And yet, the one person who hasn’t been hurt by it is Netanyahu. The failure to form a stable government has served him fairly well since it enables him to govern without actually winning an election. . . . But the election results speak volumes about both his strengths and his weaknesses.

While the incumbent prime minister finds himself in the same position he has been in for at least two years, the state of the Arab vote has changed dramatically, after Mansour Abbas split his Islamist Ra’am party from the other three that form the Joint Arab List. Ra’am is currently expected to have five seats in the Knesset. Tobin observes:

As he promised during the campaign . . . Abbas says that he is open to supporting either side of the Israeli political divide in order to advance the interests of Israeli Arabs. That opens up the possibility that one of the non-Jewish parties would become part of a government, even if it meant supporting it from outside the coalition.
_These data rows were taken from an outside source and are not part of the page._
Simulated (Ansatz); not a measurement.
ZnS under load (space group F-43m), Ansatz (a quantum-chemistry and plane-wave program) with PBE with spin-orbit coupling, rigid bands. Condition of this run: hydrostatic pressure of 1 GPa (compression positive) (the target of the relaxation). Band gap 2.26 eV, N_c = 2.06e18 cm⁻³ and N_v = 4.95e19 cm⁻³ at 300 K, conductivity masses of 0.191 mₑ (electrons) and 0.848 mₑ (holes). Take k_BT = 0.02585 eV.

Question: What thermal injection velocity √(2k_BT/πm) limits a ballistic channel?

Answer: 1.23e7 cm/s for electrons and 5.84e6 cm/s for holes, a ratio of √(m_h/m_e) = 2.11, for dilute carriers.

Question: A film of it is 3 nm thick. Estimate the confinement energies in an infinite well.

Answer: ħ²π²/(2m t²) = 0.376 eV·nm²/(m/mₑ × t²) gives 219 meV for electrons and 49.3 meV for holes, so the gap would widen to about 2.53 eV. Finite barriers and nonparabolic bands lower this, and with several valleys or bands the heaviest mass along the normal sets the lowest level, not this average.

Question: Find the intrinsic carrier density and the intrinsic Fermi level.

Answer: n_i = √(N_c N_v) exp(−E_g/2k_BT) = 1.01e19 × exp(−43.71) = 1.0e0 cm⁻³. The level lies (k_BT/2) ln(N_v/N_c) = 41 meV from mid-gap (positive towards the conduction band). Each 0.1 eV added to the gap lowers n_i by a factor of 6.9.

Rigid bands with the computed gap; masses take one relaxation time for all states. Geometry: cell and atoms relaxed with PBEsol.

If Ra’am enables Netanyahu and the Likud to govern in this fashion, . . . it would give the lie to the canard that Israel is an “apartheid state.” It would also illustrate just how far the Abraham Accords and the other normalization deals between Israel and Arab and Muslim states, have helped erode support for the century-long war on Zionism. Friendly relations with the United Arab Emirates and Bahrain are a signal to Arab voters that it’s in their interests to stop acting like auxiliaries of Palestinian terror groups.